Margarete Schütte-Lihotzky’s mythical Frankfurt kitchen
DS.WRITER:
Tasos Giannakopoulos
Margarete Schütte-Lihotzky | galeriefutura.de/
Now that Easter is coming up and we spend our time preparing and consuming foods, Easter bread and cookies, it is a perfect time to examine the exceptional case of Margarete Schütte-Lihotzky, the person who essentially created the forerunner of modern fitted kitchens that facilitate festive dinners, the typology named Frankfurt kitchen.
Frankfurt Kitchen | architecturalreview.com
Margarete "Grete" Schütte-Lihotzky (1897-2000) was an Austrian architect and communist, active in the Nazi resistance movement during WWII, whose extraordinary fate was to be the first woman to be accepted at Vienna’s Kunstgewerbeschule - today’s University of Applied Arts. Even though the empire had fallen some years ago, conservatism needed a little more time since Lihotzky got into the school only after a reference letter by the famous painter Gustav Klimt, personally prompted by her mother.
Margarete Schütte-Lihotzky | heroinas.net
Lihotzky came from a middle-class family, and after being urged by her professor Oskar Strnad to observe how people lived, and subsequently being shocked by the working-class quality of life, she decided she wanted to design for the larger majority of people. Her chance appeared with the New Frankfurt public housing program (1925-1930), directed by Ernst May, where her Frankfurt kitchen was constructed, mass-produced and ended up being reproduced almost ten thousand times until the end of the decade. Then, in public housing programs, the most innovative architects dealt with designing affordable, hygienic housing for the populace, with the residencies belonging to the state - an undertaking that, oddly enough, in the age of overpriced rental housing, doesn’t seem to concern many people.
The kitchen she designs is largely based on Taylorism, meaning that it follows certain rules for serial mass production and aims to be functional and affordable but also convenient. It strove to be a low-cost design that would contribute to efficient labour by following a scientific method. Based on studies that examined the timeframe of certain movements enacted by women within the kitchen area, Lihotzky, following a scientific direction, attempts to reduce unnecessary effort within the kitchen by minimising movements to the least possible. The space, providing a dining cart and surfaces placed strategically for faster and more efficient meal preparation, is transformed into a proper workshop of a true technician, with special places for each ingredient yet the very person who effectively manipulates the space and its tools, namely the woman, is not measured in the same standards.
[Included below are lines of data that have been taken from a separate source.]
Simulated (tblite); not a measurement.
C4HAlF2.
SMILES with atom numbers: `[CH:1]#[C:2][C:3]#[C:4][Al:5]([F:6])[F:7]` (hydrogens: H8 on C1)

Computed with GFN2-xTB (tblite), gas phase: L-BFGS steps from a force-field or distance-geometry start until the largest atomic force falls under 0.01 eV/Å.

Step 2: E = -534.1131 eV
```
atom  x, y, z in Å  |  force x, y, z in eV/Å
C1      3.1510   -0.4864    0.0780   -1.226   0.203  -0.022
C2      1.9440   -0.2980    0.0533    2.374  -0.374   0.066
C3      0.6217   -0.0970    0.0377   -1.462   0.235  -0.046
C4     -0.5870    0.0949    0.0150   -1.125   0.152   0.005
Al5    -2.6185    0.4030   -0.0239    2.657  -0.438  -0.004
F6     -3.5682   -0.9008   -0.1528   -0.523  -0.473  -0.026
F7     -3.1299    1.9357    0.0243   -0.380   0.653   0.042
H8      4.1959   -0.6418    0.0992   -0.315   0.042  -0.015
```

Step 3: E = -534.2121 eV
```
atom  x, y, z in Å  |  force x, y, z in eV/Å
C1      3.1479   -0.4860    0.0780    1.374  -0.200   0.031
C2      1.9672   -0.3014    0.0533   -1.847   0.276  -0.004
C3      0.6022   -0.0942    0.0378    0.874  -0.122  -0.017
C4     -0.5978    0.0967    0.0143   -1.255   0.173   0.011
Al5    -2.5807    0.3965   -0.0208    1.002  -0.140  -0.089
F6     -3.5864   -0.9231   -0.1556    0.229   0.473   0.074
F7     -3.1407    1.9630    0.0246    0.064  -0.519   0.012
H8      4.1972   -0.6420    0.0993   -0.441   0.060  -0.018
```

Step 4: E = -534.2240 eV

Frankfurt Kitchen Drawings | architecturalreview.com
Frankfurt Kitchen Plan | pinimg.com
Frankfurt kitchen is a project with several contradictions. As Gwendolen Webster reports, Lihotzky writes that she was pressured to become the face of the Frankfurt kitchen to promote the idea of a kitchen "by women, for women", which sounds like a quite modern advertising campaign. But, even if her actual contribution was less significant than the mythical proportions it has assumed, the Austrian architect was certainly the person who established the Frankfurt kitchen with her public declarations and speech. Another characteristic contradiction of the project concerns the time that this particular typology claims to save. Does it end up serving to emancipate the woman by giving her more time for leisure activities or does it save time so that she can be more efficient at the factory? Or does the sliding door that separates her from the rest of domestic life entrench the woman's role even more firmly in the kitchen?
Frankfurt Kitchen Model | archinect.net
Answering such questions in just a few lines seems naive to say the least, and architecture and design, fortunately, or unfortunately, have limited power in creating or solving such issues of power dynamics in society. The only thing certain is that Margarete Schütte-Lihotzky is a model designer who wants to alleviate human suffering and not use it only as moral capital or to climb the social ladder. Closing with yet another contradiction, the way we cook was forever transformed because of her, even though she herself never cooked.